The West London club are hoping the veteran striker is the panacea to cure all ills, but will he emulate the long list of guaranteed goal scorers who flattered to deceive at the Blues?
It took a while longer than expected, but it’s finally happened – Chelsea have signed Gonzalo Higuain on loan until the end of the season.
The Argentine is a short-term solution to a very pressing problem for the London club, who have impressed with their build-up play at times this season but struggled for goals of late.
Alvaro Morata scored a respectable 16 goals in 47 Premier League appearances, but his legacy is almost certainly going to be cemented as a flop after heading for Madrid earlier this week to join Diego Simeone’s Atleti.
Olivier Giroud, signed last January as a hold-up player to bring Eden Hazard and the club’s other wide attackers into play, was never going to be their 20-goals-a-season guy, but neither has he been able to plug the gaps when they needed someone to do so.
Michy Batshuayi, another poor signing the club has made in recent history, and Tammy Abraham, their 21-year-old home-grown striker, are both out on loan and neither are considered to be the answer to their scoring woes.
And that’s why Maurizio Sarri has turned to a very familiar cherubic face, one he worked with at Napoli with terrific results; Higuain scored 36 goals in the 2015/16 Serie A season, equaling the record for most league goals in a single campaign.
Naturally the Italian manager believes he is “one of the best strikers” he has worked with in his career, and the hope is that that familiarity will be the key to opening the stubborn levee keeping the goals from flowing freely at Stamford Bridge.
The question is: will it work?
The Argentine forward is perhaps as sure a bet for goals as you will get, finding the net with relative ease where ever he has gone, be it Real Madrid, Napoli, Juventus, or AC Milan.
The big question mark is over his age; Higuain turned 31 in December, and one can only presume he is only going to regress in quality the further removed we are from that marvellous campaign three years ago.
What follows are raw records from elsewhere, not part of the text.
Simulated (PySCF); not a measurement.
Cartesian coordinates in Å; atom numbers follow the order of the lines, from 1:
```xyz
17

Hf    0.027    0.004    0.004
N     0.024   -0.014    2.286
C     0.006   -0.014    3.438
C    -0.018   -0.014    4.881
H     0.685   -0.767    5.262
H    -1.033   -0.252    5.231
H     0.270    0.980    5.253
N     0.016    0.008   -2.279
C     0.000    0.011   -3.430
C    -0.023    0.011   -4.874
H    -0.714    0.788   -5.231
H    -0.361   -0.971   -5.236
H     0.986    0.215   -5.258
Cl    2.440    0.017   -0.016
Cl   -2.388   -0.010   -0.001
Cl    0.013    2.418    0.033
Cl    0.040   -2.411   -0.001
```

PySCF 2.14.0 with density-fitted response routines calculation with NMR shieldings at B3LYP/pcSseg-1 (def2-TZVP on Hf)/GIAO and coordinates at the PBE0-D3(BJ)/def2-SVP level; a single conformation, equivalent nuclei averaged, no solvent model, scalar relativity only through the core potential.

Gratefully there’s no magic clock that deems you worthless and beyond use once it ticks past that big three zero. The likes of Esteban Cambiasso and Fernando Hierro arrived at Leicester City and Bolton Wanderers when their careers at the top of the game were deemed to be over. The latter had even gone to the retirement home that is Saudi football, but still made a success of his time in England.
However, those players were defensive midfielders, a position that can lend itself to players who age gracefully, but it is worth asking the question of more attack-minded players.
Very few strikers come to the Premier League in the autumn of their career and deliver mountains of goals. Henrik Larsson impressed when he finally made a cameo, but the most recent and obvious exception to the rule has to be Zlatan Ibrahimovic, who terrorised defences during his short time at Manchester United.
The comparison with Ibra is apt, as the Swede was often criticised for scoring the majority of his goals at dominant sides, never winning the Champions League, and not doing it in a supposedly more competitive league such as the English top flight. Similar digs have been thrown in Higuain’s direction, and he will have a hell of a job on his hands to emulate him.
Much like Zlatan at United, Higi is arriving at a team starved for goals and fighting for a place in the top four. Fortunately for him he arguably has better players around him at Chelsea than his counterpart, and he will be depending on the likes of Jorginho, Pedro, Willian, et al for the kind of service that will send them to goal heaven.
Another concern is Higuain’s lack of pace in such an energetic league, but ironically that could be seen as a positive; as he’s never had pace to begin with, he doesn’t depend on it. He is a proper centre forward in every sense.
Chelsea fans will be cautiously optimistic about Higuain’s arrival, hopeful he will guide them to glory, but mindful of the fact they have seen his kind come and fail before. Veteran strikers such as Hernan Crespo, Andriy Shevchenko, and Falcao all came with the promise of making an impact in the so-called Best League In The World, yet wilted to a disappointingly disastrous degree.